Brooks launching with Mayor Vieau and School Committee member Sam Shumsky. (WMP&I)

Another shift has come to the open 8th Hampden District. This time, it brings a smaller field. On Tuesday, Chicope Ward 2 City Councilor Shane Brooks ended his bid for the seat. His exit leaves the Democratic party primary to fellow councilor Joel McAuliffe and 2021 Councilor aspirant Shirley Arriaga.

Following incumbent Rep Joseph Wagner’s shock retirement announcement, Brooks became one of the first to enter the race. His kickoff featured a full-throated endorsement from Mayor John Vieau. But even when he announced, Brooks was weighing the value of trading up in the political hierarchy at the cost of time and income.

“I took some time last week on vacation to really think about the race,” he said in a text, confirming his exit. Both the loss in income and moving on from a job he said he enjoys were factors in his decision.

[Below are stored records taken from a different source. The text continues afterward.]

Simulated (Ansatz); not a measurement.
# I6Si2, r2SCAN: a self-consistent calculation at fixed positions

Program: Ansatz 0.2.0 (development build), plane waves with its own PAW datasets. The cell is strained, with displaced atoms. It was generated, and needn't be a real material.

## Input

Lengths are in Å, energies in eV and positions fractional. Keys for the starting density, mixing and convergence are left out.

Tuesday was also the deadline to file signatures with the Secretary of State’s office to get on the primary ballot.

The 8th Hampden District consists of nearly all of Chicopee save pockets of Willimansett and downtown.

At his launch at a Chicopee watering hole this month, Brooks did strike a more conservative tone, promising support and funding for public safety workers. However, he also pointed to the growing need for mental health services, something he had witnessed in his day job. His path forward likely hinged on balancing the mood of the city’s older, less progressive enclaves with an appeal to experience.

Speaking to supporters, he pointed to the departures of Wagner and State Senator Eric Lesser, who is running for lieutenant governor. Chicopee, Brooks argued, needed somebody with somebody who had his years in elective office who could step in the breach.

City power brokers such as the numerous and powerful LaFlamme family appear to be behind McAuliffe. He also attracted the backing of several School Committee members and Council colleagues, including Tim Wagner, a freshman School Committee member. That could be a signal amid the noise—Wagner is the son of the outgoing rep.

Arriaga nearly secured an at-large Council seat last year. She has attracted the backing of prominent Latino figures, who are eager to help Chicopee’s growing Hispanic population break out politically in the 413’s second city.

Brooks himself committed few Democratic apostacies. Yet some supporters were clearly conservative independents and GOP friends willing to change their party registration for him. Democratic officeholders in Hampden County have benefitted from this tactic to pad their margins. With Brooks out, those indies in Chicopee could pass on pulling a Democratic ballot. The Republicans could stay put focus on the party’s gubernatorial primary.

Still, there will be Democrats who will seek a home in the now-altered race.

The primary is on September 6. Republican Patrick Deitner and Independent Sean Goonan filed with campaign finance regulators. However, only Goonan has turned in signatures to get on the ballot.